At a recent visit to the Sonoma County Artisan Cheese Festival, we were strolling through the books section. Pointing to a book entitled, “Cheese and Wine: A Guide to Selecting, Pairing and Enjoying”, by Janet Fletcher, I declared it as the best book of its kind on the market.
“So you like that book’” a woman said, as she approached us, “well, I wrote it.”
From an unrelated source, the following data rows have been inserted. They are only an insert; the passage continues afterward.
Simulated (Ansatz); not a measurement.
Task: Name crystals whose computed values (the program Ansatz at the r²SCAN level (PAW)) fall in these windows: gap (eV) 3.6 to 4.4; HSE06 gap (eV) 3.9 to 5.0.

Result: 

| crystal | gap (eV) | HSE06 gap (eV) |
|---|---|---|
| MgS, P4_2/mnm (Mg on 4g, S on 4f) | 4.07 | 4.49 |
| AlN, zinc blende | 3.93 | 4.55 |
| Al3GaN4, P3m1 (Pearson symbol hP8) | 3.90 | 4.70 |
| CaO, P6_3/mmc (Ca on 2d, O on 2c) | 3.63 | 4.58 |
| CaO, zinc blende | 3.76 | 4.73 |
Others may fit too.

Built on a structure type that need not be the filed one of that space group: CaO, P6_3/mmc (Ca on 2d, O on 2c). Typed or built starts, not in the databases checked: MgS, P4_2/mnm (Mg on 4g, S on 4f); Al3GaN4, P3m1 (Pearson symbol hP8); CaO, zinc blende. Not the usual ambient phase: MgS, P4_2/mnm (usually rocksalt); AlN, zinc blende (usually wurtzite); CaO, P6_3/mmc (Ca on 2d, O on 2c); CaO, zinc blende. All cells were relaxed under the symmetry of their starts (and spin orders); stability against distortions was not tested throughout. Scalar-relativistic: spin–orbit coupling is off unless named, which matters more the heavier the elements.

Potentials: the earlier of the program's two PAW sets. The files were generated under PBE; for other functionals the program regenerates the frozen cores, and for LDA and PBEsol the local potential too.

Janet Fletcher has written for several magazines including Bon Appetit and Food and Wine. She is a food columnist for the San Francisco Chronicle and has written
several books such as the aforementioned. “Cheese and Wine” lists cheeses throughout the world, in alphabetical order. For each, it provides pronunciation, type of cheese (cow, goat, sheep), country of origin, information about the cheese’s history, taste, and texture and, finally, wines that work. It was a pleasure to meet Ms. Fletcher and tell her firsthand how much I appreciate her writing.
Her book was in full use as I prepared for another cheese and wine tasting to support ArtStart, a local Santa Rosa-based non-
profit that supports high school artists by providing work opportunities in creating public murals and other projects. There would be repeat donors participating, so this year’s event must be unique and different than earlier years. The following menu highlights the adventure in store for this years guests.
#1: 2014 Bollig Lehnert Piesporter Goldtropfchen Riesling Spatlese (Mosel/Germany)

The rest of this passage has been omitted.